As we noted when the ruling came out, allowing the copyright on cheerleader uniforms to stand, with a weird “new test” (basically whether you can “separate” the design from the useful article, and if the separated design is copyright-eligible), would lead to a lot of lawsuits pushing the boundaries of that test. And that’s exactly what’s happening. And it may ruin Halloween this year. Because suddenly, Halloween costume designers are starting to sue. Specifically, a costume maker named (no joke) “Rasta Imposta” is suing K-mart for having the audacity to sell someone else’s banana costume. Really. This is straight out of the complaint:
Incredibly, Rasta Imposta argues that basic features of a banana are its “distinct visual elements.”

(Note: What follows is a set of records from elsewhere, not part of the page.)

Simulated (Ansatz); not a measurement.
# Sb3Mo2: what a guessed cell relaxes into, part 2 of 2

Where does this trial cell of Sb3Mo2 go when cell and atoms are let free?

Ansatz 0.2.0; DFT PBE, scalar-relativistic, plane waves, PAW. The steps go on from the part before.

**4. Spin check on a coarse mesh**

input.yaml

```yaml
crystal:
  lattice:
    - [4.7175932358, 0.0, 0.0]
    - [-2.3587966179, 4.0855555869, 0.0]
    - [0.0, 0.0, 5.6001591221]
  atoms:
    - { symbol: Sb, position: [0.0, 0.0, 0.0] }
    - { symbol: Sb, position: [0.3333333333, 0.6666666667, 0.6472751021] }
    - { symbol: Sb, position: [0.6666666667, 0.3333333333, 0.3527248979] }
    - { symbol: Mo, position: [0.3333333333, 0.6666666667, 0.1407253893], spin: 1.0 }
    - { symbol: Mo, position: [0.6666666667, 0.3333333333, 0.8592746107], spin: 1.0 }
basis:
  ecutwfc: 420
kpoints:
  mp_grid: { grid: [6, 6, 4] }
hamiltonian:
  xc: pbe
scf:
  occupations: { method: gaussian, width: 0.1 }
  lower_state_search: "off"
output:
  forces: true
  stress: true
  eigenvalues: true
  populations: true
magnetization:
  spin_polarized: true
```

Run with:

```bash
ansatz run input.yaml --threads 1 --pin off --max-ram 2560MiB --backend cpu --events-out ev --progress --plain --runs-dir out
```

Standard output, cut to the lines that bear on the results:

The appearance and trade dress of Rasta Imposta?s distinctive Banana Design is identified by a combination of arbitrary and distinct visual elements which make up its overall appearance, design, and trade dress, including, but not limited to the Banana Design?s bright yellow color with dark tips at the ends, the lines running down the sides, the Banana Design?s placement of the banana ends, and the cutout holes in the Banana Design.
I don’t see how Rasta Imposta can legitimately argue that its copyright covers the yellow color of a banana, the dark tips or lines running down the side. That’s kinda common to all bananas. But, still, it insists another banana is infringing.
The Kmart Totally Ghoul Costume has the same shape as the Banana Design, the ends of the banana are placed similarly, the vertical lines running down the middle of the banana are placed similarly, the one-piece costume is worn on the body the same way as the Banana Design, and the cut out holes are similar to the Banana Design.
And, no, I have no idea why Kmart has named its Banana costume “Totally Ghoul.”
This whole thing seems particularly pointless. It’s a freaking costume of a banana. But, alas, with the Supreme Court flinging open the door to pulling out elements of costumes and making them copyrightable, expect more of these lawsuits.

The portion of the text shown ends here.